Via Alex Thurston at The Seminal, Missouri Senator Claire McCaskill is putting forward legislation to cap salaries of executives at companies receiving bailout money at $400,000 per year. This stands in stark contrast to David Brooks’ foray into class warfare in today’s NY Times.
McCaskill’s legislation is reminiscent of Huey Long’s Share Our Wealth campaign, which gained steam during 1934 in the heat of the Great Depression. Among the proposals in Long’s platform were a cap on net assets, annual income, and inheritance size. In his “Share Our Wealth” speech, Long proposed:
1. The fortunes of the multimillionaires and billionaires shall be reduced so that no one persons shall own more than a few million dollars to the person. We would do this by a capital levy tax. On the first million that a man was worth, we would not impose any tax. We would say, “All right for your first million dollars, but after you get that rich you will have to start helping the balance of us.” So we would not levy and capital levy tax on the first million one owned. But on the second million a man owns, we would tax that 1 percent, so that every year the man owned the second million dollars he would be taxed $10,000. On the third million we would impose a tax of 2 percent. On the fourth million we would impose a tax of 4 percent. On the fifth million we would impose a tax of 16 percent. On the seventh million we would impose a tax of 32 percent. On the eighth million we would impose a tax of 64 percent ; and on all over the eight million we would impose a tax of 100 percent.
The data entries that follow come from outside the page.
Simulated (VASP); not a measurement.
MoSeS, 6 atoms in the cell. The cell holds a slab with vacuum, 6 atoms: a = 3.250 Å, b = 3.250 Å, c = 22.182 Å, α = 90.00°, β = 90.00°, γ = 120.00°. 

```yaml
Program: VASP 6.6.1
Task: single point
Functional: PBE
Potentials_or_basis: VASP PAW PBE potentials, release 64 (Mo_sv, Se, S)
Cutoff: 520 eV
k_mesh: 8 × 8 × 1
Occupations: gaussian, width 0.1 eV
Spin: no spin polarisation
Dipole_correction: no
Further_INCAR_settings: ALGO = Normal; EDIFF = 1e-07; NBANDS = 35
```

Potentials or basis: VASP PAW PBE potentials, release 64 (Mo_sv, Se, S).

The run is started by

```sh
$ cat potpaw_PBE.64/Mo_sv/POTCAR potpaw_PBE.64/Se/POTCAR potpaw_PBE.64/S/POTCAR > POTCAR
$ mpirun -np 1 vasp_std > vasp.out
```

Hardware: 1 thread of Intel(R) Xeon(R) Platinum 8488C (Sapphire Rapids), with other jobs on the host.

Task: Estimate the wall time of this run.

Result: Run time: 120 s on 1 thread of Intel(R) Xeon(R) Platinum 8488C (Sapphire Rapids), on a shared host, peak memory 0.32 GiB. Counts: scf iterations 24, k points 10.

What this would mean is tat the annual tax would bring the biggest fortune down to $3 or $4 million to the person because no one could pay taxes very long in the higher brackets. But $3 or $4 million is enough for any one person and his children and his children’s children. We cannot allow one to have more than that because it would not leave enough for the balance to have something.
2. We propose to limit the amount any one man can earn in one year or inherit to $1 million to the person.
3. Now, by limiting the size of the fortunes and incomes of the big men, we will throw into the government Treasury the money and property from which we will care for the millions of people who have nothing; and with this money we ill provide a home and the comforts of home, with such common conveniences as radio and automobile, for every family in America, free of debt.
Long created the Share Our Wealth Society as a national organizing platform (which would have theoretically been the precursor to a presidential campaign run), gaining over 7 million members in short order. Long’s ideas received huge following and were the source of the strongest pressure from President Franklin Roosevelt’s left.
In 1942, long after the assassination of Huey Long, FDR proposed that no American should take home a net annual income of greater than $25,000. This came just as the US was entering World War II and still in the midst of hard economic times. Sam Pizzigati at TomPaine.com writes:
All Americans were asked to pay more in taxes during World War II, and the wealthy were asked to pay the most of all, more in taxes than any Americans had ever before paid. In 1943, America’s most affluent households faced a 93 percent tax rate on all their income over $200,000. The next year, 1944, the nation’s top tax rate would rise even higher, to 94 percent on income over $200,000—the highest rate in American history.
A 94 percent tax? We scan this figure today with no small measure of disbelief. We who live in an era where politicos routinely equate taxes with tyranny cannot imagine a Congress of the United States ever imposing a tax rate so lofty. But here’s the truly incredible part. Back during World War II, many Americans, including the president of the United States, wanted our nation’s top tax rate to rise even higher.
How high? In 1942, only a few months after Pearl Harbor, President Franklin D. Roosevelt proposed a 100 percent top marginal tax rate. At a time of “grave national danger,” the president advised that April, “no American citizen ought to have a net income, after he has paid his taxes, of more than $25,000 a year. Roosevelt was proposing, in effect, what amounted to a maximum wage—at an income level that would equal, in our contemporary dollars, about $300,000.
McCaskill’s proposal strikes me as more similar to FDR’s annual income cap than Long basic ideas, but both grow from the same place — the hard-nosed progressivism of Huey Long, which enabled FDR’s tax proposal to be palatable years after Long built a national campaign around shared wealth for public good.